Other Fathers of the Church speak in the same way of Holy Communion:
“If it is daily bread,” says Saint Ambrose, “why do you partake of it but once a year?... Receive it every day in order that every day you may benefit by it. Live in such a manner that you may deserve to receive it every day, for he who does not deserve to receive it every day will not deserve to receive it at the end of the year.... Do you not know that every time the Holy Sacrifice is offered, the death, resurrection and ascension of our Lord are renewed to the atonement of sin? And yet you will not partake daily of this Bread of Life! When one has received a wound does he not seek a remedy? Sin which holds us captive is our wound: our remedy is in this ever adorable Sacrament.”

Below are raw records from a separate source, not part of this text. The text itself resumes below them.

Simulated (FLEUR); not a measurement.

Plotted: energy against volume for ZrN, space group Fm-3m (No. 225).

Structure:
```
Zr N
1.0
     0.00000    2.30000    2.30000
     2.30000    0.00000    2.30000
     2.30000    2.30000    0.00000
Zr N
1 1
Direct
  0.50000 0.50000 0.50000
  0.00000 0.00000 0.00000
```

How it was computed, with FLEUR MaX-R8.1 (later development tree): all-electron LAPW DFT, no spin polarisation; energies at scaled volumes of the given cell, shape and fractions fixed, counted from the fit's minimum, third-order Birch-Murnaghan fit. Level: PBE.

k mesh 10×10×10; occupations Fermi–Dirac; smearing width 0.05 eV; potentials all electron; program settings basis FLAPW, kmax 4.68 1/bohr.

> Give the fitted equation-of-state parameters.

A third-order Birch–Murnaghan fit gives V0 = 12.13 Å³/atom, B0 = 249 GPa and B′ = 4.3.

In order that it may be plainly proved that the faithful of the present day have no reason to act differently in this respect from those of the primitive Church, let us see how this ancient discipline has been confirmed in later times by the Council of Trent:
“Christians should believe in this Sacrament and reverence it with such a firm faith, with so much fervor and piety, that they may often receive this Super-substantial Bread; that it may be, in truth, the life of their soul and the perpetual health of their spirit, and that the strength they derive therefrom may enable them to pass from the temptations of this earthly pilgrimage to the repose of their heavenly fatherland.... The Council would have the faithful receive Communion each time they assist at Mass, not only spiritually, but sacramentally, that they may derive more abundant fruit from the Holy Sacrifice.”*
4. The evening before your Communion devote some little time to recollection in order to ponder the inestimable gift that God is about to bestow upon you, and endeavor also to excite in your soul the desire and the hope of finding therein your delight.
5. Do not conclude that you derive no benefit from Holy Communion because you find no perceptible increase in your virtues. Consider that it at least serves to keep you in a state of grace. You give nourishment to your body every day but you do not pretend to say that it daily gains in strength. Does food appear useless to you on that account? Certainly not; for, though it fail to augment strength, it preserves it by repairing the constant waste. Now, this is precisely the case with the divine Food of our souls.
*Observe, moreover, that there is no real increase in virtue without a corresponding growth in humility. Consequently the more virtuous you are the less so you will esteem yourself; the worthier you are to approach your God, the more profoundly will you feel your unworthiness. For man, no matter to what degree of virtue he attain, cannot be otherwise than weak and sinful here below, and he realizes his baseness more and more distinctly in proportion to his advancement in grace and in light.
Fénelon speaks as follows on the same subject: “Hitherto you lacked the light to discover in your soul many movements of our malicious and depraved nature, which now begin to reveal themselves to you. In proportion as light increases we find ourselves more corrupt than we supposed: but we should be neither surprised nor discouraged, for it is not that we are in reality worse than we were,—on the contrary we are better,—but because whilst our sinfulness decreases the light which shows it to us increases.”*
6. Do not fear that you are ill-prepared for Holy Communion and abuse the Sacrament because in receiving it you are cold, indifferent, and devoid of feeling. This is a trial sent or permitted by God to test your faith and to advance you in merit. All that has been said in regard to dryness in prayer might be repeated here. Try to have an abiding desire to feel for the Blessed Eucharist as ardent transports of love as were ever experienced by the saints. A desire is equivalent before God to the thing desired, as I have already quoted for you from Saint Gregory the Great; therefore you should be satisfied with this when you can attain nothing higher. Everything over and above this is grace, not merit.
7. If you dare not receive Holy Communion often because you are not worthy, then you must never receive it, for you will never be worthy. What creature could be worthy to receive a God? Nay more, to follow out this principle We should have to abandon the practice of visiting churches and of speaking to God in prayer; for a miserable, sin-stained human being is unfit to enter the House of the Lord or to converse with Him.